Boucher, weak and ineffective, presumably kills himself for his destructive role in the strike as well as his inability to adequately provide for his many children. His equally weak, helpless wife, saddled with the children, is overcome by despair and also dies shortly thereafter, probably from hopelessness and the loss of someone she was completely dependent on.
Margaret, herself, confronts the death of loved ones three times after her friend Bessie dies. At her mother’s death, she knows she must be strong because her father, in his grief, is not. So, although distraught, she exerts herself and makes decisions as both father and brother are paralyzed by mourning. When her father dies, Margaret’s initial reaction is to be still and prostrate from shock, numb, and nearly inconsolable. But she pours her sorrows out at the sight of her aunt who reminds her of her mother. When she returns to London, Margaret—energetic when she needed to be for her father’s sake—becomes relatively passive and submits herself to the solicitous attention of her cousin and her aunt.
Mr. Bell’s death within the same year triggers more despair. Gone are three people Margaret used to rely on most for advice and support. This realization is a turning point for Margaret who, while recovering from her grief at a succession of losses, assumes responsibility for her life and grows into a higher level of maturity.
Gaskell, a pastor’s wife, knows grief and how it manifests itself according to the personality of her characters. Those of us who have been touched by grief are acutely aware of what grief feels like.

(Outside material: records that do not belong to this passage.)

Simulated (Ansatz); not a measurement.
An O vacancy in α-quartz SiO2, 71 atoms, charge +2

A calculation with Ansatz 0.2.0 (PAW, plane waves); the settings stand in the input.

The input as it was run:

There is only one death in Margaret of the North and it occurs towards the end of the novel. Mrs Thornton, who would have grown quite old by then, dies. Most of the novel happens in a span of three years from Margaret and John’s marriage. I fast forward to 20 years later from that same point mostly to write the death in.
I included the death because, to me, it signals the waning of the tyrannical rule of masters upon their workers. It is also a device to show that Mrs. Thornton does connect strongly with Margaret’s daughter and develops a comfortable, if not affectionate, relationship with Margaret. Margaret, herself, is never sure until the end how Mrs. Thornton regarded her.
This chapter also depicts the reaction to the loss of a loved one by a young woman, looking towards a promising future her grandmother never imagined. She grieves, unable to go into her grandmother’s now empty house where she would have to face once again the reality of her loss. Her sorrow is made even more unbearable by guilt at being away at university when her grandmother dies and her reluctance to accept her full legacy. She finally bursts out crying in her mother’s arms. Margaret’s role as comforter continues.